Appleton Manuf'g Co. v. Star Manuf'g Co.

60 F. 411 | 7th Cir. | 1894

WOODS, Circuit Judge

(after stating the case). The utterances of the supreme court upon the question whether or not a mechanical process is patentable are not in clear harmony; Corning v. Burden, 15 How. 267; O’Reilly v. Morse, Id. 62; Tilghman v. Proctor, 102 U. S. 707; Lawther v. Hamilton, 124 U. S. 1, 8 Sup. Ct. 342; Cochrane v. Deener, 94 U. S. 788; Brown v. Piper, 91 U. S. 37. In Lawther v. Hamilton, the process was for extracting oil from oleaginous seeds, and was not entirely mechanical; but the improvement for which the patent there considered was granted consisted merely in the omission of a mechanical part of the process, namely, the grinding of the seeds under muller stones, and the patent was sustained, though not in the broad and general sense of the claim; the process being held to be “limited by the clear terms of the specification, at least so far as the crushing of the seed is concerned, to the use of the kind of instrumentality described.” In Cochrane v. Deener, the original process and the patented improvement which was in issue, comprising the use of an air blast, related to the manufacture of flour, and were entirely mechanical in character and operation.

“A process,” it was there said, “is a mode of treatment of certain materials to produce a given result. It is an act, or a series of acts, performed upon the subject-matter to be transformed and reduced to a different state or thing. If new and useful, it is just as patentable as is a piece of mach'nory. In the language of the patent law, it is an art. The machinery pointed out as suitable to perform the process may or may not be new or patentable; whilst the process itself may be altogether new, and produce an entirely new result. The process requires that certain things be done with certain substances, and in a certain order; but the tools to be used in doing this may be of secondary consequence.”
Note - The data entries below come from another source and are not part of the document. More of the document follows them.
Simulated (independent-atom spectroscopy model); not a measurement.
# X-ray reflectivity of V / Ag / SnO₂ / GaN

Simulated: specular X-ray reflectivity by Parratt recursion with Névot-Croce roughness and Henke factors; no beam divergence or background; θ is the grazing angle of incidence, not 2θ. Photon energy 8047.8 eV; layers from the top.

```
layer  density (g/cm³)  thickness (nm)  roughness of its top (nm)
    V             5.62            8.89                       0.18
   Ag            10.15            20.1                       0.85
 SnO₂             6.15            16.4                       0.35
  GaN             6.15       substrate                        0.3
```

But in Corning v. Burden, quoted with approval in Tilghman v. Proctor, it is said:

*414“A process eo nomine is not made the subject of a patent in our act of congress. It is included under the general term ‘useful art.’ An art may require one or more processes in order to produce a certain result or manufacture. The term ‘machine’ includes every mechanical device or combination of mechanical powers and devices to perform some function or to pro1 duce a certain effect or result. But where the result or effect is produced by chemical action, by the operation or application of some element or power of nature or of some substance to another, such modes, methods, or operations are called processes. A new process is usually the result of discovery, a machine of invention. * * * It is when the term ‘process’ is used to represent the means or method of producing a result that it is patentable, and it will include all methods or means which are not effected by mechanism or mechanical combinations. But the term ‘process’ is often used in a more vague sense, in which it cannot be the subject of a patent. Thus we say that a board is undergoing the process of being planed, grain of being ground, iron of being hammered or rolled. Here the term is used subjectively or passively, as applied to the material operated upon, and not to the method or mode of producing that operation, which is by mechanical means, or the use of a machine, as distinguished from a process. In this use of the term it represents the function of a machine, or the effect produced by it on the material subjected to the action of the machine. But it is well settled that a man cannot have a patent for the function or abstract effect of a machine, but only for the machine which produces it.”

In general harmony with these propositions are the numerous cases of which, in Pennsylvania R. Co. v. Locomotive, etc., Truck Co., 110 U. S. 490, 4 Sup. Ct. 220, it is said:

“It is settled by many decisions of this court, which it is unnecessary to quote from or refer to in detail, that the application of an old process or machine to a similar or analogous subject, with no change in the manner of application, and no result substantially different in its nature, will not sustain a patent, even if the new form or result has not been before contemplated.”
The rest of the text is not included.